Please join us for a UW Data Science Seminar featuring UW Herbold Fellow and Mechanical Engineering graduate student Chinmay Ratnaparkhe on Wednesday, May 20th from 4:30 to 5:20 p.m. PT. The seminar will be held in IEB G109.
“Seeing Through Composites: Automating Defect Detection from Ultrasonic Sensor Data”
Abstract: Modern commercial aircraft are built with over 50% composite materials by weight. Manufacturing these layered structures can trap hidden wrinkle defects, out-of-plane fiber waviness that reduces structural strength by up to 73%. Industry inspects these parts using ultrasonic scanners at multiple frequencies: low-frequency systems penetrate deep into thick structures for broad defect detection, while high-frequency systems provide the image clarity needed to characterize wrinkle geometry. But wrinkle characterization today remains largely manual. Trained experts interpret complex waveforms scan by scan, a process that is slow, subjective, and increasingly bottlenecked by a shortage of qualified inspectors.
This talk presents a data-driven approach to automating wrinkle characterization from ultrasound scans, built around Dynamic Mode Decomposition (DMD) and its variants as the primary feature extraction framework. The method leverages spectral decomposition to separate sequential sensor data into physically meaningful patterns, enabling interpretable defect measurements with reduced reliance on manual analysis. The talk walks through the pipeline, from data collection and signal preprocessing to feature extraction and defect characterization, and discusses preliminary results on real composite samples. It concludes with a look at alternative approaches, open challenges around scaling and automation, and broader connections to sequential sensor data problems across disciplines.

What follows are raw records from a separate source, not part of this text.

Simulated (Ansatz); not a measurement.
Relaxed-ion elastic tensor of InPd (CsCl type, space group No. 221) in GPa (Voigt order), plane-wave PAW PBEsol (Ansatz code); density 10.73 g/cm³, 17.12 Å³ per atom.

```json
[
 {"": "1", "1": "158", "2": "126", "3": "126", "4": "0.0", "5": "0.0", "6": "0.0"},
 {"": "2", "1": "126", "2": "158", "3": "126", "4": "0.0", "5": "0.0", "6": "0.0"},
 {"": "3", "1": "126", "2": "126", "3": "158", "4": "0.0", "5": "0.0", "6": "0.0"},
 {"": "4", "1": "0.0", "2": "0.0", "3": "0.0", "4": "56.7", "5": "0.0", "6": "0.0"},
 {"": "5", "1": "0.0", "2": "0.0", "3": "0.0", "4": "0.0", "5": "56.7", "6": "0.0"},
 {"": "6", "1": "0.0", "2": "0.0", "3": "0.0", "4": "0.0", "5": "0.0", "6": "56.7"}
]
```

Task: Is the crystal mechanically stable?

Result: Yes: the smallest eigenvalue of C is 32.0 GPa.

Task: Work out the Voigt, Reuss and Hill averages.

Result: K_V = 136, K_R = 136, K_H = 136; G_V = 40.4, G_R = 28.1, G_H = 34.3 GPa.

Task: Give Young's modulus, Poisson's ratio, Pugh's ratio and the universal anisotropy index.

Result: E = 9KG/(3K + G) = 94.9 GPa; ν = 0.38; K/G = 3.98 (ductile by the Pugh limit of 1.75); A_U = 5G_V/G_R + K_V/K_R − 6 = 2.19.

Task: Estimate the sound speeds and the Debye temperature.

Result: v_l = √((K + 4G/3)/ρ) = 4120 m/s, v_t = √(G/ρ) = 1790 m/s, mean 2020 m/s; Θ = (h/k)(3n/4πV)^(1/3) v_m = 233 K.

Speaker Bio: Chinmay Ratnaparkhe is a Herbold Fellow and M.S. student in Mechanical Engineering: Data Science at the University of Washington, advised by Prof. Krithika Manohar and Prof. Xu Chen. His research at the Boeing Advanced Research Center (BARC) applies spectral decomposition techniques to ultrasonic inspection data for automated defect characterization in aerospace composites. He completed his B.Tech in Mechanical Engineering from the Indian Institute of Technology (IIT) Bhilai
The 2025-2026 seminars will be held in person, and are free and open to the public.